6

My question might be silly since I'm a new vimscript user.

I need to define a variable as follows:

let foo = 1
"Implementing foo
:echo foo

Without success, I tried to increment my variable with the following syntaxes:

foo = foo + 1
++foo
foo++
foo+=1

I might miss something quite obvious, but I can't figure what.

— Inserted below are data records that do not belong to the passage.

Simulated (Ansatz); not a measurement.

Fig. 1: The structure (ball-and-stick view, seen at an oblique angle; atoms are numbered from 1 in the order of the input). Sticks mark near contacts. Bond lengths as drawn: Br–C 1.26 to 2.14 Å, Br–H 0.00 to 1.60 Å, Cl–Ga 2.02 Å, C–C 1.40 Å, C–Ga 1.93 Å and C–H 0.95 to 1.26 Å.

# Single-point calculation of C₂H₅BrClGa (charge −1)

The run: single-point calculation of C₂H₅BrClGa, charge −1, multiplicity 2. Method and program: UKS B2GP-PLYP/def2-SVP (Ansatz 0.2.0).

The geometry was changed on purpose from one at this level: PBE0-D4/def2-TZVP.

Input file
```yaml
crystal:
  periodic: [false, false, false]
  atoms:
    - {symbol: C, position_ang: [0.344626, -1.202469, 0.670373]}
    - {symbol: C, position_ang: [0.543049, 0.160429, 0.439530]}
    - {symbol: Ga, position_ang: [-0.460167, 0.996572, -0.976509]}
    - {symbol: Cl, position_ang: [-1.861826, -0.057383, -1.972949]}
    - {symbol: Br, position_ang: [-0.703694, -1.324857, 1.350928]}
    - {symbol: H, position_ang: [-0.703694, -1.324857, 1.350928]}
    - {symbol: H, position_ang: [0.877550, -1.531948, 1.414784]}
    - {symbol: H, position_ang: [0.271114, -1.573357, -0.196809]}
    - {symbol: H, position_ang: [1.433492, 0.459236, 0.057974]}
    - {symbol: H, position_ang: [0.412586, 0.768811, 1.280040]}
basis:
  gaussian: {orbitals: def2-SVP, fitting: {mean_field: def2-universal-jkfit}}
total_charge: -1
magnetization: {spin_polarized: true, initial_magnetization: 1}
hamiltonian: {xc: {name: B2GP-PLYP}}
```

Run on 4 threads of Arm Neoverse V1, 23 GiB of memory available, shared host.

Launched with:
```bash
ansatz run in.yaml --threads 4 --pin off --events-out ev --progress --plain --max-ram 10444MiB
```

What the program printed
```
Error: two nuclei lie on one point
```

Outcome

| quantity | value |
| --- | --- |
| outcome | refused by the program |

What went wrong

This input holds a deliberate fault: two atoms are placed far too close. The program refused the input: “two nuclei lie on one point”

I know about the <C-a> shortcut but I'm searching for a syntactical way of doing things.

3
  • 3
    You still need to use the :let command, so either :let foo = foo + 1 or :let foo += 1 will work. You don't need the : if you're in a vimscript, only when typing commands from inside Vim itself.
    – filbranden
    May 16, 2020 at 20:28
  • 1
    The <C-a> key binding is a Normal mode command, so it's not really related to Vim variables. It acts on the buffer contents instead.
    – filbranden
    May 16, 2020 at 20:31
  • 1
    If you want to learn Vimscript, my recommendation is the excellent "Learn Vimscript the Hard Way" by Steve Losh.
    – filbranden
    May 16, 2020 at 20:32

1 Answer 1

9

In vim script, everything has to be an ex (:) command. Thus, the way vim distinguishes a command named foo and changes to the variable foo is the let command:

let foo += 1

This is not so in vim9script, where

foo += 1

works fine, and so does ++foo (but not (yet) in an expression).